R, a statistical programming language, is a great resource for introducing both basic programming skills and elementary data literacy. While the R language itself dates back to the 1990’s, it is package-based, meaning it is endlessly extendable. As a result, R is enjoying new life as a powerful tool for ‘big data.’
What is big data? Think of data too big to fit on an Excel spreadsheet without making your computer explode. Accessing big data doesn’t require that we download it all onto our machines; instead, we can use APIs to access the data that’s stored on large servers.

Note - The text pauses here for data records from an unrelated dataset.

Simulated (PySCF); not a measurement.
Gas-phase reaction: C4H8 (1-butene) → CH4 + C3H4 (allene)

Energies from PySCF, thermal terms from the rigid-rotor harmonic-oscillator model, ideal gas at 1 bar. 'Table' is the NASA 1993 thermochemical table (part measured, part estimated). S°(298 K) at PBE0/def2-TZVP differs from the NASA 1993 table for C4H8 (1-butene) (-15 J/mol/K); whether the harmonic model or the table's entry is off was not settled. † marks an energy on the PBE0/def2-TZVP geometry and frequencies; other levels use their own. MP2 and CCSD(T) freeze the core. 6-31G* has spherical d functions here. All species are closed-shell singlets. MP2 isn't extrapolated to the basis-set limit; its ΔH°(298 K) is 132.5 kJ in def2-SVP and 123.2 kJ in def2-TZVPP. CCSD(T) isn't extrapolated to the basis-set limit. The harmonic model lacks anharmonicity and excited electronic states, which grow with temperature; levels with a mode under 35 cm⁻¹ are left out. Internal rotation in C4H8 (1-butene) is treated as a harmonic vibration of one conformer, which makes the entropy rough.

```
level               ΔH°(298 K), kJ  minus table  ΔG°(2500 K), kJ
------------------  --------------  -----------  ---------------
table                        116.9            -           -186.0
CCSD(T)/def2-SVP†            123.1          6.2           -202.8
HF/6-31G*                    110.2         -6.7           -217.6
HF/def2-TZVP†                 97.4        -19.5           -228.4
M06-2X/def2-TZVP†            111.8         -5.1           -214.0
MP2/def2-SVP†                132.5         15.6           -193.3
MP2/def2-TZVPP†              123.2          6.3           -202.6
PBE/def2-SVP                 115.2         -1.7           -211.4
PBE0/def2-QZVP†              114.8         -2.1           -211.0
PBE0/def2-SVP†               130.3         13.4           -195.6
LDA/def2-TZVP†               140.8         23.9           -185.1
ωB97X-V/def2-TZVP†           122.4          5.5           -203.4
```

R is excellent for such a task, as most publicly available data APIs have an R package already made for them, along with basic documentation on how to use it. In other words, if you teach students how to access any API, they should then be able to use the same logic to access all APIs; the Spotify API for musical valence is interesting to combine with the Genius API for music lyrics, for example. New APIs go online almost daily, and it’s hard to find a topic that doesn’t have an API with publicly available data on the subject. Interested in Art? Behance and Dribbble both have APIs, as does the Rijksmuseum and the Harvard Art Museum; what are you looking for?
While Data Science can often be misunderstood as falling only into particular fields of research (Finance, Sports, Statistics), data is now a powerful tool in nearly every field, including some that at first may seem illogical (literature analysis, astronomy). Most R users come to the field from elsewhere in academia out of a necessity to crunch large data sets, resulting in a variety of packages from multiple areas of research. The examples used in this paper focus mostly around the fields of Communications and Media Studies, but the approach can be expanded to nearly any field.
Why R? Can’t I do the same things using Tableau? In theory, yes. But practically speaking, Tableau is designed to do most of the work for you once your data is cleaned: basic statistical calculations, visualizations, and presentation. While the convenience is nice, it comes at a cost: Tableau Creator, the only Tableau package that comes close to the power of R, costs $70/month.
How much is R? It’s free, cross-platform, and open source. The best textbooks for introductory R programming are also free. And one more thing: if you can harness the power or R for data science, you will be able to work with Tableau in your sleep: it’s the difference between using software and programming: one limits our creativity, while the other requires it.
Also, learning software is not as useful of a long-term approach as learning programming. While Tableau is enjoying popularity now, it will at some point be replaced with a new software package, which you’ll then need to learn from scratch.
Applications come and go – remember Flash? What about Director? – but even if a programming language evolves or becomes obsolete, you can still apply all of the programming concepts you’ve learned to other languages.
Speaking of other languages, what about Python? While Python can do nearly anything that R can, it is not a language solely dedicated to data science (you can make websites, applications, and all kinds of non-data-based content with Python). Most data scientists using Python rely heavily on Pandas, a Python package for data manipulation. While Python is extremely powerful and a great data science tool, I’d argue that starting with R is easier, since all it really does is work with data. Once a person knows R, picking up Python is much easier.
Still not convinced? R is cross-platform, and its most popular IDE, R Studio, is also free, cross-platform, and lightweight. Since R is package based, the size and functionality of your copy of the R language is customizable. Input and Output in R is extremely easy. R Studio can also publish and host content, code, and visualizations; and also create interactive apps based on your code – still all free. It’s a one-stop shop. Download R at r-project.org, and then install R Studio from rstudio.com, and you’re up and running.
There is a wide variety of free, publicly accessible online databases that cover a very broad range of topics, allowing an instructor to introduce varying forms of data (numerical, character, logical, temporal, etc.) or choose a more specific focus. There is also an active, curated repository of R packages called CRAN (Comprehensive R Archive Network) from which you can extend R and make it more powerful (also free).
The most established R developers have not only written free textbooks1 on how to use their ideas, but they also make packages that replace some of the original, or ‘base’ R programming techniques with cleaner, easier to understand approaches (the tidyverse, as it’s called). Put another way, the leaders of modern R proselytize for it, too – and learning R now is easier than it ever was.